Road surface semantic segmentation for autonomous driving

PeerJ Comput Sci. 2024 Sep 25:10:e2250. doi: 10.7717/peerj-cs.2250. eCollection 2024.

Abstract

Although semantic segmentation is widely employed in autonomous driving, its performance in segmenting road surfaces falls short in complex traffic environments. This study proposes a frequency-based semantic segmentation with a transformer (FSSFormer) based on the sensitivity of semantic segmentation to frequency information. Specifically, we propose a weight-sharing factorized attention to select important frequency features that can improve the segmentation performance of overlapping targets. Moreover, to address boundary information loss, we used a cross-attention method combining spatial and frequency features to obtain further detailed pixel information. To improve the segmentation accuracy in complex road scenarios, we adopted a parallel-gated feedforward network segmentation method to encode the position information. Extensive experiments demonstrate that the mIoU of FSSFormer increased by 2% compared with existing segmentation methods on the Cityscapes dataset.

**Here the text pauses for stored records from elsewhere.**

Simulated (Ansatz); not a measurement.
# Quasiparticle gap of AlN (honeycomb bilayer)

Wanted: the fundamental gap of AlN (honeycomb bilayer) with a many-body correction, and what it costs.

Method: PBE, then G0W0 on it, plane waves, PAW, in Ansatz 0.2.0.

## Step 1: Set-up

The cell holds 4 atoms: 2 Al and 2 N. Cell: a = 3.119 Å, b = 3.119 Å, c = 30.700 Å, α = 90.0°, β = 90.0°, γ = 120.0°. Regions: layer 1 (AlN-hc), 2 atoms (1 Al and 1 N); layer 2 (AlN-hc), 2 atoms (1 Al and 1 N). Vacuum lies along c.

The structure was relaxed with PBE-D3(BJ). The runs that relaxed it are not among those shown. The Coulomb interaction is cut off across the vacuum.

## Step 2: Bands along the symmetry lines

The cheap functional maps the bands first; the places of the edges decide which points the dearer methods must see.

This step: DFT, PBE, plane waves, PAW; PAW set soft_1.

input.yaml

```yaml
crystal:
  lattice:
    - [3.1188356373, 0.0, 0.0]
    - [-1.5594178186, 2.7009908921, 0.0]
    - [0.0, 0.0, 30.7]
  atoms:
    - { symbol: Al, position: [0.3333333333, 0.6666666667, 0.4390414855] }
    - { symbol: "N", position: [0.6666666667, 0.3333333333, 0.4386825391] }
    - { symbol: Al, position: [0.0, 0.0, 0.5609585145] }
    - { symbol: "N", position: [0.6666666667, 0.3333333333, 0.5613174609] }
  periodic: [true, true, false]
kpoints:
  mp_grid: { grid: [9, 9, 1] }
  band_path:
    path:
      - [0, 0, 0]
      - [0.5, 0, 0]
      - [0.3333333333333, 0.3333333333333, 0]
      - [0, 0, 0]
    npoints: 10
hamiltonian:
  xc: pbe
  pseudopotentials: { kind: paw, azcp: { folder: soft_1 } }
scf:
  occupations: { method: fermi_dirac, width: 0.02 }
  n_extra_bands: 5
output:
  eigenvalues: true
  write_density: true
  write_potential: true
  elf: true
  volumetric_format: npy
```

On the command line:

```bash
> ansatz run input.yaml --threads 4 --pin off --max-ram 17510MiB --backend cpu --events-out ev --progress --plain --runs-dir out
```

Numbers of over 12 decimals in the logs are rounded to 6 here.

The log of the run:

Keywords: Cross-attention combining spatial and frequency features; Parallel-gated feedforward network; Semantic segmentation; Transformer; Weight-sharing factorized attention.

Grants and funding

This work was supported by the National Natural Science Foundation of China project (51278227), the Natural Science Foundation of Heilongjiang (LH2022F052), the National Natural Science Foundation Training Project of Jiamusi University (JMSUGPZR2022-015), the Space-Land Collaborative Smart Agriculture Innovation team (2023-KYYWF-0638), the Jiamusi University "East Pole" academic team project (DJXSTD202417) and the Doctoral Program of Jiamusi University (JMSUBZ2022-13). The funders had no role in study design, data collection and analysis, decision to publish, or preparation of the manuscript.